The housing finance company is expected to raise Rs 1,500 crore through the public issue.

The IPO comprises a fresh issue of Rs 400 crore and Rs 1,100-crore offer for sale by promoters and investors.

The offer for sale consists of Rs 498.4 crore worth of shares by True North Fund V LLP, Rs 332.2 crore worth of shares by Aether (Mauritius) (both are promoter selling shareholders), and Rs 176.4 crore shares by Bessemer India Capital Holdings II, Rs 56 crore shares by PS Jayakumar, Rs 35.9 crore shares by Manoj Viswanathan and Rs 1.1 crore shares by Bhaskar Chaudhry.

The prospectus also says that the company may consider a pre-IPO placement of up to Rs 160 crore in consultation with merchant bankers. If the pre-IPO placement is undertaken, the amount will be reduced from the fresh issue.

The company intends to utilise the net proceeds from the fresh issue for augmenting its capital base to meet requirements arising out of the growth of business and assets.

Founded by Jaithirth Rao, PS Jayakumar and Manoj Viswanathan, HFFC commenced operations in August 2010.

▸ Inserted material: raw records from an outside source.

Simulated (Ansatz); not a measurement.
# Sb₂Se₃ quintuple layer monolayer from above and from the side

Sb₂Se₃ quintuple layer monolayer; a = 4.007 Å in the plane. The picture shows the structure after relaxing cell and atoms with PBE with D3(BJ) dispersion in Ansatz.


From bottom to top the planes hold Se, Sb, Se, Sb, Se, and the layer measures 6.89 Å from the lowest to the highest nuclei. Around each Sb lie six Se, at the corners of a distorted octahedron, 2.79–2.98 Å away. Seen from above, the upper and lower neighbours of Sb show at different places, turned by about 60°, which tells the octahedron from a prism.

Its gross loan assets for the six months period ended September 2019 stood at Rs 3,113.4 crore, rising 63 percent over the same period last year. Disbursements increased 23.6 percent YoY to Rs 885.75 crore.

Profit during April-September period increased 220 percent year-on-year to Rs 36.74 crore.

As of September 2019, the company had a network of 65 branches covering more than 60 districts in 11 states and a union territory.

The book running lead managers to the issue are Axis Capital, Credit Suisse Securities (India), ICICI Securities and Kotak Mahindra Capital Company. Karvy Fintech is the registrar to the issue.

Equity shares are proposed to be listed on the BSE and National Stock Exchange.